God's Word on Sunday: We’re drawn to God through inspired words

  • January 25, 2024

Fourth Sunday in Ordinary Time (Year B) Jan. 28 (Deuteronomy 18:15-20; Psalm 95; 1 Corinthians 7:32-35; Mark 1:21-28)

Who is the mystery prophet of whom Moses and God spoke? He was never named and virtually no clues or hints were given. This led to speculation throughout the centuries, with the prophetic label pinned on different candidates. In the New Testament, he is simply referred to as “the prophet coming into the world,” and many thought that Jesus fit the role perfectly.

But perhaps the ambiguity was intentional. It could have been a way of communicating that despite the death of Moses, God’s prophetic voice would always be present in Israel. They would never lack divine guidance. The Lord would raise individuals from among the community, and there have been many — Joshua and many of the prophets of the Old Testament among them.

But that prophecy also came with a warning label: beware of imitations! Human nature being what it is, there will always be those who proclaim their own agenda — and far worse, their own exaltation and aggrandizement. It was made very clear that God has nothing to do with such people and that they will bring ruin on their own heads — hopefully before doing harm to others. History is strewn with the tragic wreckage resulting from charismatic individuals proclaiming a religious message filtered through a selfish and supercharged ego.

God’s voice comes to us constantly through the inspired words and actions of those moved by compassion, mercy, forgiveness and justice. These words and actions should draw people closer together and closer to God and they should inspire hope and new life. There are many prophets among us, some anointed by God and of them prophets with a lower-case “p,” but with a message for us just the same. Look for the words and deeds of authenticity and do not settle for anything less.  

Paul was a bit unfair in his stark contrast of married and single people. To be sure, this letter was written in a time of anxiety and end-times tension. The return of Jesus and the transformation of the world was expected at any moment. Paul was trying to keep people focussed on the most important thing — serving the Lord. But it does not follow that an unmarried Christian is more dedicated to serving the Lord than a married one. That would depend very much on the individual in question, that person’s commitment and their life circumstances. Marriage is definitely an acceptable and honoured way of serving the Lord, as is a dedicated single life. No service to God done with a sincere heart is insignificant.

On the surface, there was nothing extraordinary about the words of Jesus. Most of them can be derived from the Old Testament tradition. And yet, His words were electrifying to all who heard them. They were also extremely powerful, for even the demons shuddered in terror and begged Jesus to leave them be. They knew exactly who He was and what His presence meant for them — their days were numbered. Jesus had come to take back a wayward and fallen world from the darker forces and return it to God.

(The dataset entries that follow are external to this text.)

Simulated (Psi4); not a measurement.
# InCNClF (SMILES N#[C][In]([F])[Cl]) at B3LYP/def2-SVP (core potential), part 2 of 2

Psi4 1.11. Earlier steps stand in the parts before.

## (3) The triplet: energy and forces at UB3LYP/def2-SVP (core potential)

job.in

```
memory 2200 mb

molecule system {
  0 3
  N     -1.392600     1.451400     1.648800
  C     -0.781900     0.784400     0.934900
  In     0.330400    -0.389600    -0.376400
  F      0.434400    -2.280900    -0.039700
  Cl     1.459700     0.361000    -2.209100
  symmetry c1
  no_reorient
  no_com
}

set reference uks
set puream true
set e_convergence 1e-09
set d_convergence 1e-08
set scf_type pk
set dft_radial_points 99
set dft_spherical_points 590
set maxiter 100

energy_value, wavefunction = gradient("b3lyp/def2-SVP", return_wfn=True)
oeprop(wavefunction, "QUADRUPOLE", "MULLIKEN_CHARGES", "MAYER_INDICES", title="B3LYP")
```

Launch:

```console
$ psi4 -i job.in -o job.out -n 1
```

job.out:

In the Jewish tradition, spoken words were taken quite seriously and were given respect. Words had incredible power, for good or ill, depending on the intention with which they were uttered and the inner state of the speaker. The words of Jesus had a special resonance and energy, for they came from the mind and heart of the creator. The words were pure, untainted by selfishness, greed, fear or lust for power. They also expressed the will of God, which is always life-giving and compassionate. There is a vast difference between words that come from the depths of the heart and soul, and words that are read from a book or a sheet of paper. Our own words can have power, but much depends on us — they can be as shallow and ineffectual or deep and powerful as we choose. Speaking with authority has nothing to do with rank or office but flows from being in harmony with the divine source. And these words must be in harmony with our deeds and the way we treat others.

Speech is a wonderful instrument, and we need to use it in the way that God intended.